1 page
With sources
Need answer to this question?
Order an original paper Now!
We’re giving you a 15% discount on your first Order.
Discount Code: SKILNEW15
Use the above discount code during checkout
I’m sure some of you are listening to music to help keep yourself awake while reading about intellectual property law. Well, for this discussion, listening to music can directly help you learn about intellectual property law. For this discussion, we will try to liven things up a bit by looking at some cases involving “music plagiarism.” While some of the legal issues in this discussion are very specific for the music industry, keep in mind that the purpose of intellectual property protection is pretty much the same across industries. The idea is to encourage innovation and creativity by allowing the creator to earn a profit from their new creation without fear of their ideas being stolen. But intellectual property laws are also not supposed to be so severe that they will discourage others from innovating in the same industry. For this discussion, we will look at the music industry, since this discussion should be a tad bit more lively than a discussion about cases such as the highly technical disputes between Samsung and Apple over advanced smartphone technologies.

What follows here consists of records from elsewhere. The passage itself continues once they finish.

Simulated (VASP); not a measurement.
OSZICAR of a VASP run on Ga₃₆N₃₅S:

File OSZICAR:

One of the most widely covered intellectual property law cases in recent history is the lawsuit by the family of Marvin Gaye against the team of Pharrell Williams and Robin Thicke over their hit song “Blurred Lines”. Marvin Gaye’s family won a judgement of over $7 million, with the jury agreeing that “Blurred Lines” was a copyright infringement of the Marvin Gaye song “Got to Give It Up.” Accusations and lawsuits over music plagiarism are nothing new, but some legal experts were surprised by this verdict, and believe it will greatly widen the extent of intellectual property protection for songwriters for future cases.
For this discussion, find a case of a copyright infringement case involving a song. You can choose the Marvin Gaye case if you are a really big fan of “Blurred Lines” or “Got to Give It Up.” But so everyone does not choose the same songs, it is strongly preferable that you find another case. Whatever your favorite genre of music, you can probably find some kind of dispute, as anytime there is a big hit song it is common that other songwriters will claim their own song ideas were stolen. Another recent case involved an accusation that Sam Smith copied a song by Tom Petty. If you prefer the golden oldies, there are many famous cases, such as Chuck Berry versus the Beach Boys or a lawsuit against George Harrison alleging that he ripped off the song “He’s So Fine” by the Shangri-Las. These are just a couple examples, so do some research and find a case that interests you.
Once you have found a good example, carefully listen to the two songs that were in dispute. Post the links to YouTube if videos are available to share with your classmates. Then discuss the following issues:
- On first listen, what was your immediate reaction? Do the two songs sound so much alike that you are not surprised that a lawsuit was threatened or filed? Or are you puzzled that there was a dispute?
- Based on listening to the songs and what you read about the legal dispute, what lessons do you think you have learned about intellectual property law? Cite one of the readings from the background materials, or another article or book from Trident library on intellectual property law.
While this discussion has focused on the very narrow area of music copyrights, what implications does this have for the wider business community? Is very strict enforcement of intellectual property law such as in the “Blurred Lines” case something that encourages or discourages creativity and innovation?
Respond to:
1.
Vanilla Ice’s “Ice, Ice, Baby” versus Queen’s and David Bowie’s “Under Pressure”
Dale Avery
One case involving music plagiarism was wrote about in a 2016 Rolling Stone’s article. Vanilla Ice was sued in 1989 by Queen and David Bowie. Ice’s version, “Ice, Ice, Baby” and Queen’s and David Bowie’s version, “Under Pressure” essentially had the same hook with the exception that Ice had an extra drumbeat. They settled out of court for an undisclosed amount (Runtagh, 2016, para. 1).
It was extremely clear from listening to the songs that Vanilla Ice definitely used Queen’s and David Bowie’s musical creation to formulate his song. It was a clear cut case of copyright infringement.
2.
The Verve vs. The Rolling Stones
Ryan Lafever
Ouch. All I can say is “ouch”. This one must have hurt. I genuinely felt bad for the Verve just reading this one:
Rolling Stones, “The Last Time”: https://www.youtube.com/watch?v=MKC5cdGBY04
The Verve, “Bittersweet Symphony”: https://www.youtube.com/watch?v=1lyu1KKwC74
The long and short of this one is that “The Last Time” was recorded by the Andrew Oldham Orchestra in 1965 for the Rolling Stones. The Verve asked for, and received permission, to sample a portion of the song for their own “Bittersweet Symphony”. The Rolling Stones agreed to allow The Verve to use a 5-note section of the song in exchange for half of the royalties. “Bittersweet Symphony” ended up being very successful. The Rolling Stones, however, felt that The Verve had sampled more of the song than they originally agreed to and filed a plagiarism suit against The Verve. The Verve ended up losing all credit for “Bittersweet Symphony” to The Rolling Stones, had to watch as it was used in a Nike commercial without their consent, and worst of all, “Bittersweet Symphony” won a Grammy, but under Mick Jagger and Keith Richards names. Talk about spiteful.